The Schrödinger equation plays the role of Newton's laws and conservation of energy in classical mechanics — it predicts the future behavior of a dynamic system. It is a wave equation in terms of the wavefunction which predicts analytically and precisely the probability of events or outcome. The detailed outcome is not strictly determined, but given a large number of events, the Schrödinger equation will predict the distribution of results.
In the last episode we learned that Schrödinger and Heisenberg simultaneously discovered the equations that describe motion for tiny particles such as electrons and atoms. Although there was some initial confusion, Schrödinger quickly proved they were equivalent. In Heisenberg’s formulation operators incorporate a dependency on time, but the state vectors are time-independent.

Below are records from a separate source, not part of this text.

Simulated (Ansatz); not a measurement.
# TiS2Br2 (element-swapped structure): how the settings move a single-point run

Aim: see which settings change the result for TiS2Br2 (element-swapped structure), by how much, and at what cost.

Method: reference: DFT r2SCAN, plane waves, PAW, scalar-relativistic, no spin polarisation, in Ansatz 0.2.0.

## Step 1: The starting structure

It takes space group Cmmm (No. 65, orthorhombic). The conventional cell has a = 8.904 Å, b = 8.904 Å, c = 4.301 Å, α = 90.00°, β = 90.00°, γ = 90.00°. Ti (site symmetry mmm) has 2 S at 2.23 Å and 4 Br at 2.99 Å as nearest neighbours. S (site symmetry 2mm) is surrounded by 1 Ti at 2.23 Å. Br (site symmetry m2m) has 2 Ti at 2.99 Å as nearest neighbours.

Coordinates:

It stands in contrast to the Schrödinger picture in which the operators are constant, instead, and the states evolve in time. The two pictures only differ by a basis change with respect to time-dependency, which is the difference between active and passive transformations. In other words, they were just two different views of the same phenomenon.
Heisenberg did, however, have a point about the physical aspect of Schrödinger’s theory. What was waving in Schrödinger’s matter wave? The mathematical representation of the wave is called the “wavefunction.” In some very real sense, the wavefunction of an object is the object. In quantum theory there is no atom in addition to the wavefunction of the atom. There is just the wavefunction.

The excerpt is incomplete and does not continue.